If he were to be fair, the Chairman –- if he had wanted to include Annexes to accompany the decision to launch negotiations -- should have captured the different views of members on what would constitute modalities of negotiations. The different views on the issues were clearly spelt out in the Working Groups and can be seen in the reports of the meetings. The different views were also voiced at the informal consultations of the last two months on the Singapore Issues. However, the Chairman has failed to do so and instead he has placed only the views of the EC and Japan, the proponents of negotiations, especially for the investment and competition issues.

The EC-Japan text on investment (Annex D) was only tabled at informal heads-of-delegation meetings on 22 August, and was heavily criticized by many countries. It was not agreed that it should be included in the draft Cancun Text.

The text on Competition (Annex E) is based on one of the three options put out by F. Jenny, chair of the competition working group, to a small group of delegations and not even discussed at a HOD meeting nor adopted by the HOD meetings. In fact, Mr Jenny in an earlier paper even suggests that this option has only minority support, and he therefore put forward two other options. It is therefore strange and not acceptable that this “minority view” has now become a full Annex.

The text on transparency in government procurement (Annex F) is based on an EC paper that was floated to a small group during informal consultations the week before the Revised Cancun Draft was issued. This EC text was rejected by some developing countries present. In fact the Chair of the consultations on TGP did produce his own draft which contained positions that included more of the developing countries’ views than the EC paper, but it was not accepted either by the small group consultations. . Neither the EC nor the Chairman’s drafts were tabled at the HOD meetings. And yet the EC’s extreme draft has now surfaced as Annex F.

On trade facilitation, there is no known draft of the proponents that was tabled at the consultations or at the HOD. Yet a text with the proponents’ position has suddenly surfaced as Annex G.

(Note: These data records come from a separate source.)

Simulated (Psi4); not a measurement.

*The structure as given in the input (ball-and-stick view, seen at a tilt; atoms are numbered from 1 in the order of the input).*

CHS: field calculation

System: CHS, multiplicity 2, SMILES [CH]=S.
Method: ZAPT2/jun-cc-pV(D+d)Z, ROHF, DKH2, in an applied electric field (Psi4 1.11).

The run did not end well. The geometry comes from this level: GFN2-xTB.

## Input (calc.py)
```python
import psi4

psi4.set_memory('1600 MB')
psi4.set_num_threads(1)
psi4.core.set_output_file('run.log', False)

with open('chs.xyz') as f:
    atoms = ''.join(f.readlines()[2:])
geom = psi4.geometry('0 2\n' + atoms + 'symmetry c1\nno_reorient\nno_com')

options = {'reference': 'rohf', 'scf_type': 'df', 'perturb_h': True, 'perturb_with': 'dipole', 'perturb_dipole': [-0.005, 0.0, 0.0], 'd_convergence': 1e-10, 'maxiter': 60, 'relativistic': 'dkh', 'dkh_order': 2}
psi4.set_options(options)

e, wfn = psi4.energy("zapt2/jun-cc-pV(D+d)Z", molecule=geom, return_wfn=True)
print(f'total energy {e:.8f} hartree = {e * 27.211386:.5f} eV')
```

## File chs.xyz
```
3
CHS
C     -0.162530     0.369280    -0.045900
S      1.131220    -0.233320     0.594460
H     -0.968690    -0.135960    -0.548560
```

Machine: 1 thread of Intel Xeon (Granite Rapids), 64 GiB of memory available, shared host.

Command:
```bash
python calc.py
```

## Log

There is thus an imbalance in the structure of the Draft on Singapore issues. The proponents of negotiations have their Option 1 in the Text plus four full Annexes, which they can use to full effect in Cancun. On the other hand, the large number of countries that do not want to start negotiations have only their Option 2, without having their own Annexes on what they would like to see in the further clarification of issues. Nor are their views represented in the Annexes D to G where the Chairman has only put down the views of the proponents, especially EC and Japan.

On 27 August, 13 developing countries that are in favour of Option 2 submitted a document to the WTO General Council (with a cover letter by the India Ambassador) outlining Issues for Further Clarification for each of the Singapore Issues. The countries have requested the General Council Chairman to add these four documents as Annexes to the draft text to be transmitted to the Ministers. The aim is that countries that do not want to begin negotiations can have their views reflected on what issues should be the subject of further clarification, and thus be an alternative to the extreme existing Annexes. However the Chairman has NOT appended these alternative Annexes to his draft. On 4 Sept, the same proposal of the original 13 countries was published as an official WTO Ministerial document, this time sponsored by the LDC Group and 15 non-LDC developing countries, thus making it a document formally sponsored by 40 members. This document should be given prominence during the Cancun discussions even though it is not part of the draft text.